By Patrick Svitek
As political contrasts crop up in the Houston mayoral race, one campaign is not letting the other forget an apparent endorsement from the highest-profile Republican in Texas: U.S. Sen. Ted Cruz.
A week before voters in Cruz's hometown sent state Rep. Sylvester Turner and former Kemah Mayor Bill King to the Dec. 12 runoff, King revealed in a since-deleted tweet that Cruz had voted for him — and said it was an "honor" to have the conservative firebrand on his side.
Now the campaign of Turner, a longtime Democrat, is planning to draw attention to the Cruz factor as it sharpens his differences with King, a Republican-leaning businessman. Turner's team got its start Sunday with a tweet linking Cruz to King, calling them both "too extreme for Houston."
"Ted Cruz is one of the most divisive members of Congress who is willing to shut down our government when he doesn’t get his way. And Bill King tweeted that it was an ‘honor’ to receive Cruz’s vote," Turner spokeswoman Sue Davis said in a statement later Sunday.
"King ... has now deleted that tweet. But he can’t delete the truth. One of the principal differences between Sylvester Turner and Bill King is that Rep. Turner has a long history of bringing people together; King’s ‘honored’ friend does the opposite."
On Monday, King's campaign countered that Turner was trying to make the race "as partisan as possible" by bringing up Cruz. The businessman is already seeking to paint Turner as a "career politician" who would keep the city on a fiscally unsustainable path.
The dustup over Cruz's support could have implications in a nonpartisan race in which both hopefuls are presenting themselves as unifying figures whose candidacies transcend party lines. They nonetheless bring their own political affiliations to the contest: Turner has been a Democrat throughout his 26-year tenure in the Texas House, while King, who describes himself as an independent, was able to assemble a GOP-leaning coalition last week that helped him advance to the second round.
The tweet followed an interaction King and Cruz had at an early voting site in Houston a day before the senator left the city, where his campaign is based, for the third GOP presidential debate in Boulder, Colo. King's campaign said the tweet went out after King offhandedly mentioned the encounter in an interview.
".@tedcruz great bumping into you at Wast Gray Voting station. What an honor to have you punch support for Bill King on your ticket! BK" read the tweet, which was posted at 7:17 p.m. Oct. 27 and gone by the end of the hour.
Asked two days later in Iowa whether he voted for King — Cruz did not immediately respond to a reporter. He later said through a representative that he is "not getting involved in local races."

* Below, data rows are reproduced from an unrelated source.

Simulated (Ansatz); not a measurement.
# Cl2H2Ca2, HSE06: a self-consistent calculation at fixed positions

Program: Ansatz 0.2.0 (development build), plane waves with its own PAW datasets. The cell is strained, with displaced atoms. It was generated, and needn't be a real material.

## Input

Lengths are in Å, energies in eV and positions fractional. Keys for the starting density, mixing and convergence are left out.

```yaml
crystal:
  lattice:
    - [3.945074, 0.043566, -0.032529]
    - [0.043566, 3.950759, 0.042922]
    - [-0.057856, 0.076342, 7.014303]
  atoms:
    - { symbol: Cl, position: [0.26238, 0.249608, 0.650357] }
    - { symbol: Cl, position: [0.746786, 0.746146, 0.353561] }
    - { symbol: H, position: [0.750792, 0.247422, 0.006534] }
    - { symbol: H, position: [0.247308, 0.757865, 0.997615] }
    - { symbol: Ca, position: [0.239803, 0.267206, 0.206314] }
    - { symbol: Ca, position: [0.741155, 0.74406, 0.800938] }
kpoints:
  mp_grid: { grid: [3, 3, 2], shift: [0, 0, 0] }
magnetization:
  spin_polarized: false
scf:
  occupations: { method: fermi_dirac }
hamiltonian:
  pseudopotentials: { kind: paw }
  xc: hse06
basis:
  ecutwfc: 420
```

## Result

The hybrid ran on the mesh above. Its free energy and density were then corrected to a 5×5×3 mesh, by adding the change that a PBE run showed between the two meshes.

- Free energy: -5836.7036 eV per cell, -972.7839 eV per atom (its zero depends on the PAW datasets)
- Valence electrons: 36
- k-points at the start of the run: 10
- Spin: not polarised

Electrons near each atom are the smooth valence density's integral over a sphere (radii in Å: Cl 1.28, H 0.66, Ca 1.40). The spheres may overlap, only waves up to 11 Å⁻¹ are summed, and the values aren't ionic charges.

On Monday, King's campaign said the tweet was deleted because King thought it was inappropriate to publicize Cruz's vote without his permission. At the same time, the King campaign emphasized the support he has from across the ideological spectrum, ranging from his campaign treasurer and finance chairman — both lifelong Democrats — to conservative backers such as state Sen. Paul Bettencourt of Houston and the C Club of Houston.
"Sylvester Turner wants to make the election as partisan as possible because he has no solution to Houston’s serious problems other than raising property taxes and kicking the can down the road on the city’s looming pension and infrastructure crisis," King spokesman Jim McGrath said in a statement Monday.
"A more relevant question than who Senator Cruz voted for is: what is Sylvester Turner’s plan to solve the pension crisis? After 26 years in Austin and 60+ mayoral debates and forums, he has offered none. Is he going to tell Houstonians what he plans to do about the most serious problem the City is facing before the election?"
King has made pension reform central to his bid for City Hall, most vocally proposing a transition from defined-benefit to defined-contribution plans. Turner advocates "working with all stakeholders to reach common ground" in tackling the city's $3.2 billion in unfunded liabilities.
Brandon Rottinghaus, a political science professor at the University of Houston, said the introduction of Cruz into the runoff could hold peril for Turner, who is thought to have built-in advantages in demographics and turnout.
"One downside to this is that if you activate Republicans by making this a clearly partisan race, then you run the risk of making people vote who otherwise would note vote," added Rottinghaus, who noted GOP voters in the Democratic-leaning city proved to be a potent force in the Nov. 3 election when they had a rallying point in Houston's nondiscrimination ordinance.
While Cruz and King have known each for years, the two arguably represent different wings of the GOP. King has billed himself as "unapologetically moderate" — the title of a book he wrote last year — while Cruz has staked his political identity on an unyielding brand of conservatism.
When King was a columnist for the Houston Chronicle, he expressed concern that Cruz's involvement in the 2013 government shutdown could hurt Republicans' chances of future electoral gains. King playfully concluded in an Oct. 16, 2013, column that Cruz is "actually a Democratic Manchurian candidate sent into the ranks of the Republican Party to blow himself up, taking as many Republicans bystanders with him as possible."